竹西寛子
Born in 1929 in
Hiroshima, Takenishi Hiroko was a witness to the first
atomic bomb attack in history, at the age of
sixteen. After
V-J Day, and throughout the
Allied occupation of Japan, American
censors under the control of
SCAP Douglas MacArthur kept literature pertaining to the bomb out of the public's reach, and so the attack on Hiroshima was not chronicled in detail by the
popular media.
Takenishi came of age during this time, enrolling at Waseda University in 1950 and engrossing herself in postgraduate literary studies of Motoori Norinaga and the Tale of Genji afterward. She became an essayist in the early 1960's, writing about Japanese literature, and her 1964 work Yukiki no Ki ("Writings that Come and Go") won her her first major literary prize in Japan.

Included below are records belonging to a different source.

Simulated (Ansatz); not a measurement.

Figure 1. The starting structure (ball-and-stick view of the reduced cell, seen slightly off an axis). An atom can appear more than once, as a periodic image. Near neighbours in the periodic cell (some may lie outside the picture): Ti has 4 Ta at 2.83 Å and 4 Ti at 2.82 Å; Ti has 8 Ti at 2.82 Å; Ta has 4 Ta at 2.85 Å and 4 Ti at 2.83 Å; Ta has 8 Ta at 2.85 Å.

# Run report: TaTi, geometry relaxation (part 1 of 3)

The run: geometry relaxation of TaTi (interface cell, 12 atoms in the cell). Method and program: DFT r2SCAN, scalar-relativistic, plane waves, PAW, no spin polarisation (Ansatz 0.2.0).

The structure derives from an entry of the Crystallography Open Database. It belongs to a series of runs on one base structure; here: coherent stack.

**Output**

By that point, many Japanese were questioning the motives of the United States in East Asia, and the younger generation was already in open revolt against the goals of politicians like Kishi Nobusuke. Novelist Ibuse Masuji had published the first major Japanese historical fiction account of Hiroshima, Kuroi Ame ("Black Rain"), in 1965. Takenishi set aside her studies, and sat down to write her own chronicle of the attack.
The resulting work, her 1969 short story Gishiki ("The Rite"), marked her fiction debut, and is still one of the most graphic and frightening accounts of the A-bomb's fall ever written. It is also the only Takenishi work that has ever been translated into English, appearing in Oe Kenzaburo's 1985 anthology 'Crazy Iris' and Other Stories of the Atomic Aftermath. In it, Takenishi presented the attack on Hiroshima through contrasts with the works of classical Japanese literature she had studied before, and focused on the psychological effect it had on its survivors decades afterward.
She followed this meme to publish two collections of Hiroshima-related short stories, 1975's Tsuru "The Cranes" and 1978's Kangensai ("The Orchestral Festival"), before leaving ground zero behind and returning to the kinder, gentler world of literary criticism, where she remains today.